The Goal of Christianity Exposed: Take your money and rape your child
Widespread Sexual Child Abuse by Christian Clergy
Christian clergy have been under much scrutiny over a long series of scandals involving sexual child abuse.
The abuse has occurred in communities large and small, in private homes and in church. In 2008, the Pope was apologizing again, this time in person to President Bush, about the extent of the child sex abuse in the Catholic Church4 in the USA, and the Canadian prime minister made an official apology to his indigenous population, because “between 1870 and 1996, an estimated 150,000 indigenous children were wrenched from their homes and sent to Christian boarding schools, where many were sexually and physically abused”5. Not even schools have been safe from the secret violence. The worst frequency of abuse has been when Christians themselves live with other Christians, as we see in “Christianity and Sexuality: The Damaging Results of Faulty Teachings: 6. Internal Abuse” by Vexen Crabtree (2015).

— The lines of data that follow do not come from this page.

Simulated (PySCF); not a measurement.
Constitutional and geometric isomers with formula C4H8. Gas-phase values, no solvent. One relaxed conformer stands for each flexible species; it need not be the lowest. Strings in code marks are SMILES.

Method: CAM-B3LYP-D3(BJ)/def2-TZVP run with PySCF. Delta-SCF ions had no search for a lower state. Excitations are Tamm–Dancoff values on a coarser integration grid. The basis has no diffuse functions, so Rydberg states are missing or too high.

In 2010 the Pope met with German senior Catholics to discuss 170 child abuse cases by German priests, and German Bishop Robert Zollitsch apologised again to victims of the abuse.6
In 2001 the Pope sent an apology by e-mail for a string of injustices committed by clergy in the Pacific nations, which included priests and missionaries forcing nuns to have sex and then abortions” — “Pope denounces ‘evil’ sex priests” (BBC News 2002)7
Father James Porter victimized 200 minors in the 12 years between 1960 and 1972 when he was active in the priestly ministry. Many of his victims report violent rape, cruel humiliation, and punishment that can only be described as sadistic. One priest who “saw” Porter rape a child defended him, when confronted by a parishioner, with response, “Father is only human.” In 1993 he pleaded guilty and was sentenced to 18 years in prison for a portion of his offenses.
Many priests, even those sent for psychiatric treatment for child abuse, are kept in positions of authority in the Church9. Maybe because the Church is lacking so many priests, and to expel them all would be too damaging to the structure of the Church.
More than a dozen suicides by priests facing public exposure of their sexual activity were recorded between 1990 and 199310.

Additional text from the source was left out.